The Dragon Within Us
/Book Review: When Women Were Dragons
When you read the words lush, rollicking, and imaginative to describe a new novel, it’s difficult to not read it. And when several people you admire as readers recommend it, then it turns into an impossibility, especially when the plot turns on the ability of women in the 1950s being able to turn themselves into dragons.
Such is the case with When Women Were Dragons published in May 2022. There’s a bonus for us Minnesotans. The author, Kelly Barnhill, lives in Minneapolis (her hometown) with her husband and three children; in 2017 she won the Newbery Medal for her fourth novel, The Girl Who Drank the Moon.

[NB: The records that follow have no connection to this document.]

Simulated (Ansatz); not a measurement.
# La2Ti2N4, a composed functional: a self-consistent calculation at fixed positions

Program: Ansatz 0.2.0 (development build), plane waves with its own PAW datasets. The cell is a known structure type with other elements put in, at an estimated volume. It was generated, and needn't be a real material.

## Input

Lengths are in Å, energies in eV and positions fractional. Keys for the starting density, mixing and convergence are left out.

When Women Were Dragons, Barnhill’s first adult novel, is set in Wisconsin and centers on the life of a young girl, Alex Green, and the aftermath of the “Mass Dragoning” of women in 1955 when hundreds of thousands of ordinary mothers, wives, sisters – you get the picture – sprout wings, scales, and talons in retaliation for living in such confined, constricted roles in that decade. They take revenge and then fly away seemingly to never return again. Young Alex is left to help raise her cousin, whose mom has dragoned, under the illusion that the girl is her sister and to cope with her own increasingly frustrated and fragile mother. After six years, and herself still in high school, she takes on the burden and the joy of raising her cousin to adulthood all the while carefully nurturing her own innate sense of possibility.
The construct of the novel grabbed me from the beginning because I was born in 1950, a decade about which millions of people (mostly men, it’s been my experience) romanticize. My mother, mother-in-law, grandmothers, and women mentors, though, shared with me another side to the decade, one that saw a loss of freedom for so many women who were called to help run the country during World War II. To sustain the war effort and the country’s economic strength, women marched into factories, board rooms, universities, think tanks, intelligence agencies, decoding squads, the military branches – you name it, and women did it. When the war ended, though, these same women found themselves summarily dismissed and sent packing back to home and hearth. They felt marginalized, lost, and depressed (remember “mother’s little helper”, so readily prescribed to to women in the 1950s and 1960s?). Truth be told, the 1950s stood as a beacon decade for only a small percentage of the U.S. population.
When Women Were Dragons dips into fantasy and into history to show why so many women later began to push back, to be seen and treated as multi-dimensional, multi-faceted, multi-talented persons in addition to their “traditional” roles as wives and mothers. This combination provides a wallop of a narrative, and I found myself reading into the late night until the final page.
I won’t give away too much because this book is a page-turner. Yes, it contains sad and dark parts. It also, though, shows the beauty and benefits of intersectionality, the positive effects when choices are available for all, and the complex gender roles with which all of us humans grapple. And, yes, it asks us to question, once again, why women must constantly push back to live their best selves, to use ALL their talents, to lead and not just follow, to not be subject to a pigeon-holed life. The recent limitations being forced on women still say, “You cannot be trusted to know yourself or run your life.” Hog wash.